LINBIT / linstor-server

High Performance Software-Defined Block Storage for container, cloud and virtualisation. Fully integrated with Docker, Kubernetes, Openstack, Proxmox etc.
https://docs.linbit.com/docs/linstor-guide/
GNU General Public License v3.0
984 stars 76 forks source link

Snapshot rollback failed #418

Open 1563932024 opened 2 months ago

1563932024 commented 2 months ago

When the node unexpectedly shuts down and a snapshot is created, after some time the node returns to normal, but the snapshot rollback fails at this point.
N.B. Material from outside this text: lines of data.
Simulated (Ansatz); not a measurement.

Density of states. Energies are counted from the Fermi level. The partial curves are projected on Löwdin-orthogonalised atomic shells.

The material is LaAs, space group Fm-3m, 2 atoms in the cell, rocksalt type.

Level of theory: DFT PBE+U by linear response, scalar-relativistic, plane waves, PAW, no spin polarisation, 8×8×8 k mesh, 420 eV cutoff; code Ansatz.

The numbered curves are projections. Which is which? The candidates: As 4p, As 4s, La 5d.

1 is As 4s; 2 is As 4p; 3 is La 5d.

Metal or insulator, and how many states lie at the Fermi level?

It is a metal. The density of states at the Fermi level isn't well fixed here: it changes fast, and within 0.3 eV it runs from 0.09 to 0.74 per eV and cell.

[root@stor1 ~]# linstor n l
╭────────────────────────────────────────────────────────────────────────────────────────────╮
┊ Node  ┊ NodeType  ┊ Addresses               ┊ State                                        ┊
╞════════════════════════════════════════════════════════════════════════════════════════════╡
┊ stor1 ┊ SATELLITE ┊ 10.0.0.225:3366 (PLAIN) ┊ Online                                       ┊
┊ stor2 ┊ SATELLITE ┊ 10.0.0.170:3366 (PLAIN) ┊ Online                                       ┊
┊ stor3 ┊ SATELLITE ┊ 10.0.0.240:3366 (PLAIN) ┊ OFFLINE (Auto-eviction: 2024-09-03 17:38:12) ┊
╰────────────────────────────────────────────────────────────────────────────────────────────╯
To cancel automatic eviction please consider the corresponding DrbdOptions/AutoEvict* properties on controller and / or node level
See 'linstor controller set-property --help' or 'linstor node set-property --help' for more details
[root@stor1 ~]#
[root@stor1 ~]#
[root@stor1 ~]#
[root@stor1 ~]# linstor s c test1 snapshot2
WARNING:
    Snapshot for resource 'test1' will not be created on node 'stor3' because that node is currently offline.
SUCCESS:
Description:
    New snapshot 'snapshot2' of resource 'test1' registered.
Details:
    Snapshot 'snapshot2' of resource 'test1' UUID is: 93d33a54-c354-41b7-9d4d-f2b9611c5388
SUCCESS:
    (stor2) Resource 'test1' [DRBD] adjusted.
SUCCESS:
    Suspended IO of '[test1]' on 'stor2' for snapshot
SUCCESS:
    (stor1) Resource 'test1' [DRBD] adjusted.
SUCCESS:
    Suspended IO of '[test1]' on 'stor1' for snapshot
SUCCESS:
    (stor1) Resource 'test1' [DRBD] adjusted.
SUCCESS:
    (stor1) Snapshot [ZFS-Thin] with name 'snapshot2' of resource 'test1', volume number 0 created.
SUCCESS:
    Took snapshot of '[test1]' on 'stor1'
SUCCESS:
    (stor2) Resource 'test1' [DRBD] adjusted.
SUCCESS:
    (stor2) Snapshot [ZFS-Thin] with name 'snapshot2' of resource 'test1', volume number 0 created.
SUCCESS:
    Took snapshot of '[test1]' on 'stor2'
SUCCESS:
    (stor2) Resource 'test1' [DRBD] adjusted.
SUCCESS:
    Resumed IO of '[test1]' on 'stor2' after snapshot
SUCCESS:
    (stor1) Resource 'test1' [DRBD] adjusted.
SUCCESS:
    Resumed IO of '[test1]' on 'stor1' after snapshot
[root@stor1 ~]# linstor s l
╭───────────────────────────────────────────────────────────────────────────────────────────────────╮
┊ ResourceName ┊ SnapshotName   ┊ NodeNames           ┊ Volumes  ┊ CreatedOn           ┊ State      ┊
╞═══════════════════════════════════════════════════════════════════════════════════════════════════╡
┊ test1        ┊ snapshot2      ┊ stor1, stor2        ┊ 0: 5 GiB ┊ 2024-09-03 17:28:37 ┊ Successful ┊
╰───────────────────────────────────────────────────────────────────────────────────────────────────╯

At this point, the node has returned to normal, but the snapshot rollback fails.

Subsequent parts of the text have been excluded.